1087. Brace Expansion

Problem Description

In this problem, we're given a string s that represents a list of words with some embedded choices. These choices are expressed in two different ways:

  • If a letter doesn't have any alternatives, it appears in the string as a normal character.
  • If a letter has multiple options, these options are enclosed within curly braces {}. Each option within the braces is separated by a comma. For example, the string "{a,b,c}" could represent three alternatives: 'a', 'b', or 'c'.

Our task is to expand this string s by generating all possible combinations according to the options given for each character, and return them in a list sorted in lexicographical (dictionary) order.

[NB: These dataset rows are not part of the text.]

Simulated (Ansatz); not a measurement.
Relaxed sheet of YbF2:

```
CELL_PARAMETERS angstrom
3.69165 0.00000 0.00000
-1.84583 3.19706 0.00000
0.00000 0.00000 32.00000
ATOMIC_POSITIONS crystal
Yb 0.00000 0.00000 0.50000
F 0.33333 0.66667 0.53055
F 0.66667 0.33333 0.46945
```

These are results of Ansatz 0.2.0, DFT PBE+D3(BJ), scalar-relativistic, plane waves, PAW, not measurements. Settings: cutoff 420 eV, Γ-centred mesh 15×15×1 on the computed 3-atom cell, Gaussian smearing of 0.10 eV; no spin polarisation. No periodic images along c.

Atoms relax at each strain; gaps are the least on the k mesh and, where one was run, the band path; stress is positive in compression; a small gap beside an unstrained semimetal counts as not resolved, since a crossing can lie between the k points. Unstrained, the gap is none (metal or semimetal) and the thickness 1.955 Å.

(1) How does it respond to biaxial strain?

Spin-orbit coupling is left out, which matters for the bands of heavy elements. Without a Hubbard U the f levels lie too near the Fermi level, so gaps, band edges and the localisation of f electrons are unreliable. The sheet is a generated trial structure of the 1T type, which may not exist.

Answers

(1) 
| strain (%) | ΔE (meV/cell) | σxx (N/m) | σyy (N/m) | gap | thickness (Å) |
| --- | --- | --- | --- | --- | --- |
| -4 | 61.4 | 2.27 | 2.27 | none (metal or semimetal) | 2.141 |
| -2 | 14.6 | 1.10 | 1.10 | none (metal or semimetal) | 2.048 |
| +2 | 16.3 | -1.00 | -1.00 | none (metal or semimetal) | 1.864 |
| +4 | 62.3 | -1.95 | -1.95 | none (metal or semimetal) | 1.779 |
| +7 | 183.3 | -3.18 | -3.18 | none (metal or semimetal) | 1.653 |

For instance, given the input s = "a{b,c}", we should return ["ab", "ac"], which are all possible words formed by picking one option at each position where choices are given.


To solve this problem, we can approach it with a depth-first search (DFS) strategy. Here's how we can break it down:

  • Parsing the input string: We need to parse the input string s to separate each character or group of options (delimited by {}) into a list. This gives us a clear structure that we can easily iterate over.

  • Building combinations with DFS: We will use DFS to explore every possible combination by trying each option at every step. DFS allows us to dive deep into each branching path of options until we reach the end of the list, at which point we will have a complete word.

  • Backtracking for cleanliness: While we're exploring options with DFS, we need to add and later remove characters from a temporary list that represents the current word being built. This method is known as backtracking and it's a crucial part of the DFS approach since it helps us keep track of the current state without affecting other branches in the search tree.

  • Sorting the results: Finally, once we have found all possible combinations, we'll sort the resulting list to conform to the lexicographical order requirement stated in the problem.

The provided solution code follows these steps using a couple of helper functions convert for parsing the string and dfs for doing the depth-first search and backtracking. The convert function is designed to handle the curly braces and split the options into a list, while the dfs function does the heavy lifting of constructing the result set. Once the DFS traversal is complete, a sorting operation ensures the results are returned in the correct order.

Solution Approach

The solution to the problem involves a depth-first search (DFS) algorithm along with a strategy for parsing the input string and organizing it into a list of options. Below, we'll walk through the implementation of the solution step-by-step:

  1. Parsing the input:

    • The input string s is parsed with the help of the convert function.
    • The function checks each character of the input, looking for the opening curly brace {.
    • When it finds an opening curly brace, it looks for the corresponding closing brace } and extracts the options within as a list after splitting by comma ,.
    • If there are no curly braces found, the characters are appended to a list as a single-item list.
    • The result is stored in items which is a list of lists that represents all the individual units (single characters or groups of options) that can combine to form the required words.
  2. Depth-first search (DFS):

    • We use the dfs function to recursively construct all possible words from the items list.
    • The function dfs takes two arguments, i, which denotes the current position in items we're at, and t, a temporary list that holds the current word being constructed.
    • On each recursive call, the function iterates over all options in items[i], adds an option to t, and recursively calls itself with the next position (i + 1).
    • Base case: If i equals the length of items, it means we've reached the end, and a complete word has been constructed. This word is then joined and added to the final answer list ans.
  3. Backtracking:

    • During the DFS, we keep appending choices to the temporary list t.
    • After exploring each option, we need to revert back to the state before the choice was made. This is achieved by popping the last element from t, allowing us to backtrack and explore the next option.
  4. Sorting and returning the result:

    • After all possible words have been constructed, we sort the list ans to satisfy the lexicographical order requirement.
    • The sorted list is returned as the final output of the expand function.

Here is a snippet of the code from the provided solution that demonstrates the use of DFS and backtracking:

1def dfs(i, t):
2    if i == len(items):
3        ans.append(''.join(t))
4        return
5    for c in items[i]:
6        t.append(c)
7        dfs(i + 1, t)
8        t.pop()

In the code, t.append(c) corresponds to making a choice, the recursive call dfs(i + 1, t) explores deeper with the choice made, and t.pop() undoes the choice (backtracking) so we can explore the next option. The entire solution is a classic application of DFS with backtracking to generate all possible combinations.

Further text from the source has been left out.